The scenario in B2 is not about identifying motivations or enjoying a plausible story. It's a dungeon to be beaten.

I know, from experience, that it is possible to use the module in a different way (see eg Keep on the Borderlands shenanigans). But that's a departure from what it is written for.
 

How come, the original plot was stop raids on areas around the keep and figure out the evil cult behind the Caves of Chaos.

By stop you mean slaughter various humanoid tribes ... drive them from their home .... and take their wealth for yourself. All to protect the "civilized" lands pushing against the caves.

The humanoid tribes were the main evil in the caves of Chaos, the cleric was merely an organizing force that made them more of a existential threat than a minor annoyance.

I don't think type of plot that works well in the modern era.
 

By stop you mean slaughter various humanoid tribes ... drive them from their home .... and take their wealth for yourself.

I don't think type of plot that works well in the modern era.
It's strange to me. It is like your view of this adventure is so narrow, that you can't imagine someone else playing it differently than how you describe. I am sure, if someone said, "Hey, we were running Rime of the Frostmaiden, but then the players decided they wanted to help destroy Ten Towns because one of the towns was sacrificing people," you wouldn't have a problem with it. They did what their table decided to do. The DM may have presented a different context.

So why is it so hard to believe that some people played this adventure and didn't just slaughter everything? Why is it so hard to believe that for many tables, they formed factions with one of the groups? Why is it so hard to believe the DM didn't set up one of the groups as really, really, really, evil? (Maybe the intro was that group killing a man and terrorizing his wife.) Why is it so hard to believe that certain DMs set part of the caves up as an evil cult, that if left alone, would eventually kill all the creatures in there - and then the Keep?

It just seems myopic.
 

It's strange to me. It is like your view of this adventure is so narrow, that you can't imagine someone else playing it differently than how you describe. I am sure, if someone said, "Hey, we were running Rime of the Frostmaiden, but then the players decided they wanted to help destroy Ten Towns because one of the towns was sacrificing people," you wouldn't have a problem with it. They did what their table decided to do. The DM may have presented a different context.

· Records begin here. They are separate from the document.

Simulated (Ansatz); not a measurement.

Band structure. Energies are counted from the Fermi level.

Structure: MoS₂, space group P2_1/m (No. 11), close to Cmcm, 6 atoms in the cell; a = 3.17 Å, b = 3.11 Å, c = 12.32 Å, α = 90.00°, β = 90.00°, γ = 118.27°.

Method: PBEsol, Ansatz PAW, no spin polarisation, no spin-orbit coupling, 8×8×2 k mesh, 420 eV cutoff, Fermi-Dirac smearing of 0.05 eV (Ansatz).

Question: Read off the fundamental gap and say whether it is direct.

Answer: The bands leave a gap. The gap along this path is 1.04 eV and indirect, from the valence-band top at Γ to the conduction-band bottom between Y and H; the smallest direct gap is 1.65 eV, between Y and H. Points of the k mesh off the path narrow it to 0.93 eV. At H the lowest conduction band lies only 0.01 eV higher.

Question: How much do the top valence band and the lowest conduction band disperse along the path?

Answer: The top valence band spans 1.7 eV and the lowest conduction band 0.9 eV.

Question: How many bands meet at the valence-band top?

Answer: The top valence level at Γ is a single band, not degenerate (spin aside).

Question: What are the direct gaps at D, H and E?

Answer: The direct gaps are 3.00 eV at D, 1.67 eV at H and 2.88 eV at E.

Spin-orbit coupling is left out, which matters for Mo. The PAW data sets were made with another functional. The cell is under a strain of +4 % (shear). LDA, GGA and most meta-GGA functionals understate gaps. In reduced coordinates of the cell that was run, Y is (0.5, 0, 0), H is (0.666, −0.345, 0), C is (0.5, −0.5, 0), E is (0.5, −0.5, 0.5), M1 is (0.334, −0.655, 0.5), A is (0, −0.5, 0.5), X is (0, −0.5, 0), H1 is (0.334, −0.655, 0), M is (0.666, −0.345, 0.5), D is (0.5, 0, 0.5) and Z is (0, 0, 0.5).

So why is it so hard to believe that some people played this adventure and didn't just slaughter everything? Why is it so hard to believe that for many tables, they formed factions with one of the groups? Why is it so hard to believe the DM didn't set up one of the groups as really, really, really, evil? (Maybe the intro was that group killing a man and terrorizing his wife.) Why is it so hard to believe that certain DMs set part of the caves up as an evil cult, that if left alone, would eventually kill all the creatures in there - and then the Keep?

It just seems myopic.
Reviewing a module based on what a DM could hypothetically add to it doesn't make any sense. Yes, a DM can change anything and run things differently than they're written, certainly. That's not really saying anything.

What I am criticizing about kotb is what is in the text.
 

The scenario in B2 is not about identifying motivations or enjoying a plausible story. It's a dungeon to be beaten.
I am ok with beating a dungeon as the mission, but the dungeon still needs to be plausible and not just a pile of random monsters and traps.
 

Reviewing a module based on what a DM could hypothetically add to it doesn't make any sense. Yes, a DM can change anything and run things differently than they're written, certainly. That's not really saying anything.

What I am criticizing about kotb is what is in the text.

Every adventure is hypothetical until it makes its away to the game table.

Moreover, every DM is unique, as is his/her world (even if its a reflection of another). The idea that any DM runs a module straight RAW is--unusual. The idea that every groups of PCs approaches the caves the same way is equally so.

Perhaps, I run in unusual circles, but I've never run a module that didn't go off the rails mid-way. My players have always acted outside the writers' expectations--thereby turning the adventure on its head And my gaming experience has been better for it.

Standard set up + wacky PC antics = gaming perfection (YMMV).
 


agreed, but you still need to base a review on ‘what is there’ and not on what a DM can hypothetically turn it into (good or bad)
Also, the more interesting encounters, NPCs, etc., the more likely it can be spun and altered to taste. If I read a bland module, I'm very unlikely to be inspired to make it my own.